1. databases
  2. mapreduce
  3. scalability

Efficient Time Series Data

Providing fast access to a large set of time series data needs a bit more than just an indexed database table.

Many sites provide statistics for their users’ contents. And many of them provide a graph of how many events (plays/views/visits) the content got over time.

This is easy when aggregating over the raw events data. But that’s neither particularly fast nor scalable. As soon as the number of events or the time window gets too big this approach is no longer feasible.

A natural choice is to rollup the data into time buckets. By creating counters per different time units, the number of operations can be kept at a minimum and still provide fast aggregation over large time windows. The time needed then no longer depends on the actual number of events.

Calculating the aggregate then becomes as simple as adding a couple of counters. It’s the sum of the most covering aggregates that fit into the given time interval.

Getting the total count for the interval from 2008-11-31 until 2011-02-03 means getting 8 values and adding them.

The 8 rollup values used by the query

Choosing the time units here defines the read pattern and the number of counters needed. A natural combination of bucket units would, of course, be year+month+day but year+week+day could be an option, too. Even just rolling up the counts into day buckets could make sense. The icing on the cake is when the units can be kept abstracted enough and switching between models is possible without bigger efforts.
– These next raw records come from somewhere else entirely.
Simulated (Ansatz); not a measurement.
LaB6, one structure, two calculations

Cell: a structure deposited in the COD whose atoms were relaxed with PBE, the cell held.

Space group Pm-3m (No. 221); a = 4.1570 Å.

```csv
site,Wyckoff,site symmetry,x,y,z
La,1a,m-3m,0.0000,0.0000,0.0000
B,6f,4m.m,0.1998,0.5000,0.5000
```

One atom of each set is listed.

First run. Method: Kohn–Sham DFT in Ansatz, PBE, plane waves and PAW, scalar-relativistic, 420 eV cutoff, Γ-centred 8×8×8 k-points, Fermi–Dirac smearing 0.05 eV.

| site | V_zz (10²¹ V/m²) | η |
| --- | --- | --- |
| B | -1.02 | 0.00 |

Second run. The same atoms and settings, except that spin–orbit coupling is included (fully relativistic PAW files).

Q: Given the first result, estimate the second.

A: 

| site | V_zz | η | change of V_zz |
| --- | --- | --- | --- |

But for an informed decision, it’s best to check against real user request and to calculate the required storage needs.

Rollups with Map Reduce

While the read path should be clear the events still need to be rolled up. A naive approach is to increments counters while they arrive. A fan-out where a single event causes multiple increment operations

event at 2011-03-14 =>
  2011 += 1
  2011-03 += 1
  2011-03-14 += 1

This puts a lot of write pressure on the store. Of course, an increment is not just a write but also a read. And on top of that of all that these increments should happen in a single transaction. And this still doesn’t account for the read load.

Another option is to generate the counters from log files. Which could be implemented with a simple map-reduce job. The mapper emits the data for the track and/or global counters.

func mapper(lines [][]string) [][]string {
  var result [][]string
  for _, line := range lines {
    date := line[0]
    track := line[1]

    // per track counters
    result = append(result, []string{track, date})

    // global counters (if needed)
    result = append(result, []string{"*", date})
  }
  return result
}

Next, the data gets sorted. A distributed setup also needs a partitioner to split the data up per track+year. This guarantees that a single reducer sees the data of a full year per track. Otherwise, I could not calculate the full rollup per year.

The reducer is simple but the real workhorse. It detects changes in the incoming data, does the rollups and emits the final counts.

func reducer(lines [][]string) {

  counter_d := 1
  counter_m := 1
  counter_y := 1

  prev_d := ""
  prev_m := ""
  prev_y := ""
  prev_t := ""

  for i, line := range lines {

    date := line[1]
    d := date[0:10]
    m := date[0:7]
    y := date[0:4]
    t := line[0]

    if i != 0 {

      if d != prev_d {
        write(prev_t, prev_d, counter_d)
        counter_d = 1
      } else {
        counter_d += 1
      }

      if m != prev_m {
        write(prev_t, prev_m, counter_m)
        counter_m = 1
      } else {
        counter_m += 1
      }

      if y != prev_y {
        write(prev_t, prev_y, counter_y)
        counter_y = 1
      } else {
        counter_y += 1
      }

      if t != prev_t {
        counter_d = 1
        counter_m = 1
        counter_y = 1
      }
    }

    prev_d = d
    prev_m = m
    prev_y = y
    prev_t = t
  }

  if prev_t != "" {
    write(prev_t, prev_d, counter_d)
    write(prev_t, prev_m, counter_m)
    write(prev_t, prev_y, counter_y)
  }
}

Ideally, this job will create the data that is ready for a bulk import into a fast store that can then serve the web requests in a timely manner.

The code is just for demonstration purposed and not suited for real-world usage. But here is the full code in a playground to see the example in action.

From Batch to Real Time

Calculating the rollups purely in a batch job creates a lag. Whether that is acceptable or not depends on the use case but often enough real time stats are now the requirement.

With a hybrid approach, a lambda architecture can close the gap from batch to real-time. The batch layer provides the rollups up until a certain point in time. Everything past is served from a fast in-memory layer.

Combining Rollups and Real Time Counters

The in-memory layer can even be transient as the eventual source of truth will always be the batch layer. A similar architecture is serving the play count statistics at SoundCloud.